The bill for learning to drive goes on, and although the number of passes may well have dropped, all these costs haven’t stopped people from learning to drive, or at least wanting to learn to drive. Since 1935, 52 million people in the UK have taken the driving test, and over the years plenty of changes have been made to the test itself. To help you understand the history of the UK driving test and map out what is currently required from a candidate, we’ve put together a written timeline.

1903 – 1935

In 1903 the first driving licence was introduced. The licence was originally designed to help us identify vehicles and their drivers. The fee was five shillings and had to be paid via the Post Office. In 1931 the first edition of the Highway Code was published by the Ministry of Transport, which highlighted the evolving requirement for rules and regulations on the road.

1935 saw the introduction of voluntary testing. Voluntary driving tests were developed to prevent a huge waiting list of candidates when the test finally becomes compulsory. Sadly, all driving tests had to be suspended for the duration of World War II. The instructors were redeployed to fuel rationing and other traffic duties.

1946 – 1968

1946 was the year that testing resumed. By the 1950s the pass rate for the driving test saw changed to 50% and the test fee had doubled. In 1958 provisional licences only lasted a short six months, so in 1962 people who had held more than seven of these licences were required by law to take a driving test. Failing to do so meant that the licensing authority had the right to refuse any further application from these particular candidates.

The first register for approved driving instructors was set up in 1963 to ensure teachers have the correct knowledge and skillset to pass on to learners. To become approved as an ADI, instructors were required to pass both written and practical tests.

1965 was all about organisation and abiding by rules and regulations. As a result, the first-ever centralised licensing system centre took over from individual councils.

1969 – 2014
In 1969 several changes are made to the test and this continues right through to 1976 Changes include a ban on dual accelerator controls unless they have been disengaged, a new law that requires all instructors to be officially registered and a transition from traditional green paper licenses to computerised driving licences.

In the 1980s, both the full driving and provisional licences are extended and valid until the holder turns 70 years of age.

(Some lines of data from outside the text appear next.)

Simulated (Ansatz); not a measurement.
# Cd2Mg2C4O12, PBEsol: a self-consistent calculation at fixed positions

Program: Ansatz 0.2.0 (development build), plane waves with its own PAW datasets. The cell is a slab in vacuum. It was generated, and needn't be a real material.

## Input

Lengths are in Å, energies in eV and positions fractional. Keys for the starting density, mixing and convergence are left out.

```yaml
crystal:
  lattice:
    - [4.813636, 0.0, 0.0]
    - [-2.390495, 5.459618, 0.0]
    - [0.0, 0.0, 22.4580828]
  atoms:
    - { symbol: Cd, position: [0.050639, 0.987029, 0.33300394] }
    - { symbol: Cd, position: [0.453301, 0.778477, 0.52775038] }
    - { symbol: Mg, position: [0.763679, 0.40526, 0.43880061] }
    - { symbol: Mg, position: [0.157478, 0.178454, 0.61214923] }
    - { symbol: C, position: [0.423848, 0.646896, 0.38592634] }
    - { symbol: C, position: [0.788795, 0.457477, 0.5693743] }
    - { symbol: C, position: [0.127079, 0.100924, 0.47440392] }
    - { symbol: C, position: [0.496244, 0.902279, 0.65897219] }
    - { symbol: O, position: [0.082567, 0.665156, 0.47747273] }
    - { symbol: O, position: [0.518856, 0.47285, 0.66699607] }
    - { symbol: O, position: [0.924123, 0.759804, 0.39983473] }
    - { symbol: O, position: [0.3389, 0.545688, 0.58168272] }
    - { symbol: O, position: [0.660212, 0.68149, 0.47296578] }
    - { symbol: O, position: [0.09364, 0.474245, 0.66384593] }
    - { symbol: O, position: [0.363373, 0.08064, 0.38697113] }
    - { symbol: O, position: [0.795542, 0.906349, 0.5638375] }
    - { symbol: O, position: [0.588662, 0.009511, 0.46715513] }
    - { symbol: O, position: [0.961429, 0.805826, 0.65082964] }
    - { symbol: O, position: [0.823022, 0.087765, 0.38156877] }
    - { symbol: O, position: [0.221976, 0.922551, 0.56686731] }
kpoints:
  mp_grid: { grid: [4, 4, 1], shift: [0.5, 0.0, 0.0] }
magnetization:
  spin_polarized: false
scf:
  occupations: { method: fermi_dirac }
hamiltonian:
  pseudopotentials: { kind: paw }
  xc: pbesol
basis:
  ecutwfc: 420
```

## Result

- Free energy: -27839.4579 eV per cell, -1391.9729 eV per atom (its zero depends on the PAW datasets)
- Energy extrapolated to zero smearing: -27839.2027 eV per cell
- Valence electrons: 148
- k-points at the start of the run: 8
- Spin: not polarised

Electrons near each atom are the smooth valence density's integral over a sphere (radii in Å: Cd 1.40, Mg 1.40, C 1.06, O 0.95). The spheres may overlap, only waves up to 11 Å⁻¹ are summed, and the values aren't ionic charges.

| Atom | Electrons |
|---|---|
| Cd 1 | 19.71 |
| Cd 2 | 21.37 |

1995 is the year of The Pass Plus scheme, which was introduced to help new drivers gain experience and reduce the risk of road accidents. Following this in 1996 was the introduction of the all-important written theory test, which relates to questions about the Highway Code. By the year 2000, the theory test is carried out using touchscreen technology and can now be booked via the Internet.

More recent years have also seen big changes to the UK driving tests, like the multiple choice reform in 2012 and rumour that drivers may soon be required to prove they can listen to a sat-nav or demonstrate that they can multitask while driving.